Let $X$ be a topological space. We define a relation on $X$:
$$x \approx y : \quad \Leftrightarrow \quad x \in \overline{\{y\}}.$$
In general $\approx$ is no equivalence relation since it lacks symmetrie. But of course it generates an equivalence relation $\sim$ on $X$ (the smallest equivalence relation containing $\approx$).

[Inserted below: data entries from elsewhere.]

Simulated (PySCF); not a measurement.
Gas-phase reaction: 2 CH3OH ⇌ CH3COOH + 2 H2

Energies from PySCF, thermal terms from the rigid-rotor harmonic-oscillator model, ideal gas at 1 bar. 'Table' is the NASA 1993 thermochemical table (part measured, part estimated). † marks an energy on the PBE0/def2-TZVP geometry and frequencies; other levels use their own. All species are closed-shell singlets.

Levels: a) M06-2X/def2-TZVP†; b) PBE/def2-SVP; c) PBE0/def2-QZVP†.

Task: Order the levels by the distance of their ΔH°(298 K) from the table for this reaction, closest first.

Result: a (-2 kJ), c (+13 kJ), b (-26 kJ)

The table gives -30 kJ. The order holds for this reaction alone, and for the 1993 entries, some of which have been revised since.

My question: Is $X/\sim$ a $T_1$ space?
Or in other words: Are the equivalence classes of $\sim$ closed?
Best Answer
Consider the topology on $X=[0,\infty)$ generated by closed subsets $[a,\infty)$ and with addition of $\{0\}$ as a closed subset. So open subsets are generated by $[0,a)$ and $(0,\infty)$. You can verify that $A\subseteq [0,\infty)$ is closed if and only if $A$ is of the form $\{0\}$ or $[a,\infty)$ or $\{0\}\cup[a,\infty)$. It follows that
$$\overline{\{x\}}=\begin{cases} [x,\infty) &\text{if }x>0 \\ \{0\} &\text{for }x=0 \end{cases}$$
As a consequence $0\not\sim x$ if $x>0$.
On the other hand you can easily check that if $x,y>0$ then $x\sim y$.
Combining these two we get that the equivalence class $[1]_\sim=(0,\infty)$ is not closed. In fact the quotient space $X/\sim$ is equal to $\{[0],[1]\}$ with topology (of open subsets) $\{\emptyset, \{[1]\}, X/\sim\}$.